Kō Ngāpuhi te iwi.
Nō Otangaroa ōku tūpuna.
Kei te noho au ki Hihi.
Kō Myjanne Jensen tōku ingoa.
Tēna koutou, tēna koutou, tēna koutou katoa.
Kia ora everyone, my name is Myjanne (pronounced "My-Anna") Jensen and I am your new editor.
It's an extraordinary honour and privilege to be stepping into this role, particularly following on from the legacy my predecessor, Peter Jackson, has created before me.
Peter's career was one of epic proportions and something most journalists could only ever dream of, myself included.
I have huge respect and admiration for Peter and know he will forever remain one of the Far North's most valued and cherished assets.
In my first editorial I wanted to formally introduce myself and to tell you a bit about who I am.
I also thought it would be a good opportunity to invite you to write in and tell me your ideas around what you might like to see in this next chapter of the paper's evolution.
I am a first-generation Australian, born and raised in Brisbane to a Danish father and Maori-Pākehā mother.
I am married to Jade (Ngāti Porou/Ngāti Tama/Ngāti Kahungunu) and have four beautiful little girls, Audrey, 8, Minnie-Jane, 5, and twins Maggie and Moana, 3.
Before moving to Te Hiku (and in addition to my time in Australia), I have lived in Denmark and Japan and therefore speak fluent Danish and conversational Japanese. My goal is to one day also become fluent in te reo Māori.

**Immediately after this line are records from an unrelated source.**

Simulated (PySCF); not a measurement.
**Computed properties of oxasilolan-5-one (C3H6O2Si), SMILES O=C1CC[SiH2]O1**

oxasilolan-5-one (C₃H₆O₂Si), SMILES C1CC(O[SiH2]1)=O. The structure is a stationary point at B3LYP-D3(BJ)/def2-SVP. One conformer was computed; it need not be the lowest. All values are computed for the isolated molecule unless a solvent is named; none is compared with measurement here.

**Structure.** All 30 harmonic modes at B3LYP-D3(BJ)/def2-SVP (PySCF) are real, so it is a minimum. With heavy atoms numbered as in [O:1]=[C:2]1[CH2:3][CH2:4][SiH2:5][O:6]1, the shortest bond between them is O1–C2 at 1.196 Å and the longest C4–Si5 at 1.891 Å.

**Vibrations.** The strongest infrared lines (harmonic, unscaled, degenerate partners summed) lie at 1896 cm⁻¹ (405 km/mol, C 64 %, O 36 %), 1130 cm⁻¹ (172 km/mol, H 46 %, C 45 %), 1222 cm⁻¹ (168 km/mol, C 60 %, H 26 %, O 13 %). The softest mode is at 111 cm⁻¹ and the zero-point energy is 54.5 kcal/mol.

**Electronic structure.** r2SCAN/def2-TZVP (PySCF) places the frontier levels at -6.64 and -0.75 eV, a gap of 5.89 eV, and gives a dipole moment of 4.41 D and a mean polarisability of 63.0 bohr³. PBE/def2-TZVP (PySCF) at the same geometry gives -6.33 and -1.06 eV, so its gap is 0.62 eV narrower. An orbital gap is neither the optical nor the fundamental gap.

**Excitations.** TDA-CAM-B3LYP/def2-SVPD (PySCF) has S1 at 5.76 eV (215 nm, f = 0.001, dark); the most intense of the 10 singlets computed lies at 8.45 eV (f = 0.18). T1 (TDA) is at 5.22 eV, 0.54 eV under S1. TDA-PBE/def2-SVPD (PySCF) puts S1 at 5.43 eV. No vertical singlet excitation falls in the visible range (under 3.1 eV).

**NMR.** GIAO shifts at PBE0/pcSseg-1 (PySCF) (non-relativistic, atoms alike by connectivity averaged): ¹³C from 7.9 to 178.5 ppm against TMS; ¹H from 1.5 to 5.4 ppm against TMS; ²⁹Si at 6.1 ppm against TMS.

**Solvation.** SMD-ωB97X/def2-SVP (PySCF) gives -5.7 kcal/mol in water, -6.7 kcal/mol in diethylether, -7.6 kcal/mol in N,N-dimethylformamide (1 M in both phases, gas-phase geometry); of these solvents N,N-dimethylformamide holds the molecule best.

In terms of my journalism career, before coming to the Age, I worked as a public relations manager for Annah Stretton's digital marketing agency, Fish Digital. Prior to that, I spent more than 10 years working in the Australian media across radio, online and print.
My love of storytelling began as a small child when I would listen to my parents' stories about their respective childhoods growing up in Denmark and New Zealand.
Having parents with two completely different cultural backgrounds was a blessing in disguise, as it fostered a deep appreciation and insight into two very different worldviews.
It also taught me I had much to learn from both and that both were equally worthy and valuable.
I think the same goes for telling a story - it's always of utmost importance to ensure we as journalists include both/all sides of a story and, in turn, produce fair and balanced evaluations of a situation.
I know that was something Peter was famous for and, while I'm not audacious enough to presume I could ever scratch the surface of what he has achieved, I can promise you an equal sum of passion and commitment to ensuring all voices are heard.
I can also promise that local Far North content will always remain front and centre of everything I do.
I'm therefore very excited to start this new journey with you, our Northland Age readers, and hope you'll continue to enjoy and support your local rag.